Support Additional Constraints for IRIS-ZO

[cohnt]

The IRIS-NP algorithm (implemented as IrisInConfigurationSpace in Drake) allows the user to specify additional constraints for the generated region to satisfy via the prog_with_additional_constraints field of IrisOptions. It would be great if IRIS-ZO could support this as well. I think the main design question is whether there should be a subclass of CollisionChecker that supports additional constraints, or if they should be specified via a field in IrisZoOptions.

cc @AlexandreAmice @wernerpe

[cohnt]

@sherm1 I'm happy to handle this, but could use some advice on which approach to take for the implementation. Who's responsible for CollisionChecker? (Maybe they could have some insight into whether it's acceptable to make a new subclass.)

[sherm1]

Looks like @calderpg-tri and @SeanCurtis-TRI could advise on CollisionChecker.

[calderpg-tri]

On a fundamental basis, I think CollisionChecker is the wrong place to put this. Inside TRI we use an additional interface, PlanningSpace, to combine collision checking (generally via an owned CollisionChecker) with additional constraints (joint limits, stability, etc) for planning purposes.*

* I do intend to make much of our internal planning tools public in planning/sampling_based/dev soon, probably within the next month, but I don't think the specific API of PlanningSpace (versus the role it serves) is that important here.

[calderpg-tri]

To elaborate a bit more - the CollisionChecker API right now is tricky enough to implement consistently and performantly against a range of underlying collision-checking methods. For example, adding additional behavior to CalcRobotClearance to support arbitrary constraints would, I think, be basically impossible to do in any principled way.

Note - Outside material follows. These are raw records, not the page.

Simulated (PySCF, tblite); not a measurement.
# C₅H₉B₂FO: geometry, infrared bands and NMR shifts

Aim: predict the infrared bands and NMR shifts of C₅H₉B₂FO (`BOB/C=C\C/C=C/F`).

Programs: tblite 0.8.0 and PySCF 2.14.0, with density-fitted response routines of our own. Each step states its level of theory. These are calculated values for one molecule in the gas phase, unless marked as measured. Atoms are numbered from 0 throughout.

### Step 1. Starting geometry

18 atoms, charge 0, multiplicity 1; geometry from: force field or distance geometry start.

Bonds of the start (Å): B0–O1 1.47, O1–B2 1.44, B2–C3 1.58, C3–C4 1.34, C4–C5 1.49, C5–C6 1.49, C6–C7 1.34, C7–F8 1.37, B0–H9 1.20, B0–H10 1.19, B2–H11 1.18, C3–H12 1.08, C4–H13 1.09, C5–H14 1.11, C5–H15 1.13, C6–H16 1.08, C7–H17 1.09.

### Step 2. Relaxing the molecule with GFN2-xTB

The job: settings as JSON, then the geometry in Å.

Likewise, much of the complexity of CollisionChecker is a consequence of managing per-thread resources. Adding arbitrary constraints with their own complex resource management needs would make it much harder to document and maintain safe behavior. In our implementation of PlanningSpace that supports arbitrary constraints, the behavior is much more complicated than the un-constrained implementations, and we don't even try to expose the constraints back to the user - all MathematicalProgram operations that use those constraints are entirely handled with the PlanningSpace which manages per-thread resources.

[cohnt]

Thank you for sharing! Definitely sounds like we shouldn't go making a new CollisionChecker instance for this. Long-term, it would be very cool if the IRIS-type algorithms could take in a PlanningSpace, since they're pretty well-equipped to handle those additional constraints. But for now, I'll just upgrade the algorithm to handle this separately from CollisionChecker.

For now, I'll probably plan to use a similar setup to IrisInConfiurationSpace, where the user-provided options contain an auxiliary MathematicalProgram prog_with_additional_constraints, where the user can add additional constraints that should be satisfied.

@wernerpe does this sound good to you? Note that we can also handle arbitrary functions via EvaluatorConstraint. We can also integrate nicely with the multithreading, since Evaluator reports its threadsafe status.

[calderpg-tri]

We can also integrate nicely with the multithreading, since Evaluator reports its threadsafe status.

It's important to note here that many (perhaps most) of the "interesting" constraints can't be thread-safe due to needing an MbP context, and thus tying your ability to parallelize to whether or not all of the provided constraints can be evaluated in parallel is likely going to be very limiting. The way our constrained PlanningSpace works is that constraints are specified via

/// A function type to build constraints using the provided standalone
/// CollisionCheckerContext.
///
/// Note: the only mutable operation that constraints may perform on the
/// provided context is setting positions and/or velocities.
///
/// Note: the returned Constraint objects may share (or alias) the provided
/// context; this is expected for any constraint that needs access to the plant.
/// However, the factory function itself must not share (or alias) the provided
/// context after it returns, as any later uses of the provided context may
/// cause thread safety or lifetime issues.
///
/// Note: we make no guarantees about when the factory function will be invoked
/// to create constraints, except that constraints will be created prior to use.
/// The factory function will be copied by the constrained planning space, and
/// any clones of the planning space will copy it as well, so the factory
/// function must be valid to call at any point the planning space or its clones
/// are still alive.
using ConstraintsFactoryFunction =
    std::function<std::vector<std::shared_ptr<drake::solvers::Constraint>>(
        const std::shared_ptr<drake::planning::CollisionCheckerContext>&)>;

and then the PlanningSpace implementation ensures that each thread has its own copy of constraints as needed to parallelize all queries.

[cohnt]

I think we can live with that. There are definitely a few interesting constraints we care about that we can formulate pretty easily as threadsafe constraints. For example, all the fancy constraints for the constrained bimanual IRIS-NP regions I've been making are just mathematical functions, so I think we can use EvaluatorConstraint for those and tag them as threadsafe?

For the more complicated ones stemming from MbP, a better option is probably using IRIS-NP2 (#21822), which I'll also be working on implementing. That one doesn't use parallelization -- it instead solves optimization problems, so it can interface with the user-provided constraints directly.